So too does contemporary writer and psychotherapist Donald Robertson, one of the leading thinkers of the modern Stoicism movement, in his recent book How to Think Like Socrates: Ancient Philosophy as a Way of Life in the Modern World. Like his ancient Greek and Roman predecessors, Robertson uses Socrates to make a compelling argument about how Socratic philosophy and modern cognitive-behavior psychology can help us better navigate whatever life throws our way. Unlike many of today’s self-improvement gurus, Robertson notes, Socrates gives us tools for thinking and solving problems rather than brittle, inflexible rules that shatter on contact with reality.
But How to Think Like Socrates is more than an accessible, readable synthesis of biography, philosophy, and psychology. It’s a timely warning against demagogues and political charlatans—and shows how Socrates himself can serve as a role model for living honestly in low, dishonest times like our own.
Socrates rose to prominence in Athens during the rule of the great democratic statesman Pericles. He lived through an age of war, pestilence, and political turbulence that saw Athens ultimately give up on the democratic ideals Pericles had championed.
Robertson presents Pericles as a small-d democrat, a political leader committed to ruling through persuasion and consent of the Athenian people rather than threats, coercion, and violence. In foreign affairs, moreover, Pericles claimed that he expanded the Athenian empire by giving benefits to the city-state’s allies rather than receiving or extorting tribute. He brought out the best in Athens and its citizens, “continually appealing to reason and justice” rather than the imperatives of power.
But war and plague claimed Pericles, leaving Athenian politics vulnerable to the depredations of demagogues and charlatans. “As desperation took hold in Athens,” Robertson observes, “so did political cynicism and despair; at the same time, religious disillusionment and superstition were on the rise.” Into this political and social vacuum came Cleon, whom Robertson describes in eerily familiar terms as “a businessman whose wealth came from his family’s tannery… a political outsider, a demagogue who quickly gained popularity by attacking the ruling elite.”
Where Pericles spoke to the best in his fellow citizens, Cleon appealed to their worst instincts. Again, it’s hard not to see the present in Robertson’s depiction of the past: Cleon insulted his political rivals, and Athenians “found his unusually brash style more entertaining than the polished rhetoric of established statesmen.” Soon enough, Cleon’s “outlandish behavior” became the norm in the Assembly, and “Genuine statesmen gave way to demagogues, who stoked the fear and anger of the citizens and pandered to their greed and other vices.”

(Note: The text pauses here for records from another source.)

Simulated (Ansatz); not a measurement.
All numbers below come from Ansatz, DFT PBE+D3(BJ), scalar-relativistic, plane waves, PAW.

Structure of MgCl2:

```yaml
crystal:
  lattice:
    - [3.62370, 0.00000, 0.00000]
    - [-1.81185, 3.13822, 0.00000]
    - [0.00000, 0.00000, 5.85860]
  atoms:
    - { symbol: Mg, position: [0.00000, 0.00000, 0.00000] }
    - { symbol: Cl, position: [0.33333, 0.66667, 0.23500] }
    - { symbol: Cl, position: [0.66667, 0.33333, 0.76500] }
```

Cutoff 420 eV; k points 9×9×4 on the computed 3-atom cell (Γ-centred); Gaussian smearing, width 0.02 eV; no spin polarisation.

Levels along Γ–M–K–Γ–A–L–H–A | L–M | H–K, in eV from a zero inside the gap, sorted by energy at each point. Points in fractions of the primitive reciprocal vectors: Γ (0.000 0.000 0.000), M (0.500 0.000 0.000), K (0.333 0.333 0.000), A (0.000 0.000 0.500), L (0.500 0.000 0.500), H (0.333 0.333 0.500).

This turn to demagoguery would ultimately cost Athens the war, its democracy, and its soul. When the Assembly debated what to do with Mytilene, a rebellious one-time ally of Athens, Cleon claimed that might made right and pushed the most punitive measure possible: the death or enslavement of the entire population of Mytilene. When the Assembly had second thoughts, Cleon—often suspected of corruption himself—accused his rivals and opponents of taking bribes. Democracy, he charged, was too weak and slow to truly be effective; “Athens needed a strong leader like him, to save them from the chaos caused by indecision.”
Robertson’s Socrates “watched from a distance, observing how easily Cleon was able to conceal his own corruption by accusing his critics of corruption, undermining the democratic process, while posing as a champion of the people and promising to be their savior.”
All the while, Robertson’s Socrates fulfilled his duties as an Athenian citizen—he and his protégé Alcibiades had been out on campaign with the Athenian military while the plague ravaged the city itself—and incessantly questioned those who claimed to be wise in one respect or another. Socrates, according to Robertson, was concerned above all with “whether or not those wielding power possessed the wisdom and virtue that might make them competent to be in charge.” He interrogated Protagoras, the philosophical advisor of Pericles, as to whether wisdom, virtue, and good citizenship could be taught, Alcibiades about the origins and nature of justice, and the Sophist rhetorician Gorgias on the different ultimate goals of rhetoric and philosophy.
Cleon would go on to die in battle, and Athenian oligarchs staged a series of coups against the city’s democracy with Alcibiades, in Robertson’s telling, standing as democracy’s most prominent defender before his assassination. Sparta eventually won its war with Athens, imposing an oligarchy on the city that became known as the Thirty Tyrants—a regime that more than earned this sobriquet with its campaign of rampant executions of political enemies and confiscations of property from foreigners. Socrates remained in Athens despite the danger he faced from Critias, once a member of the Socratic social circle and now the head of the murderous new regime.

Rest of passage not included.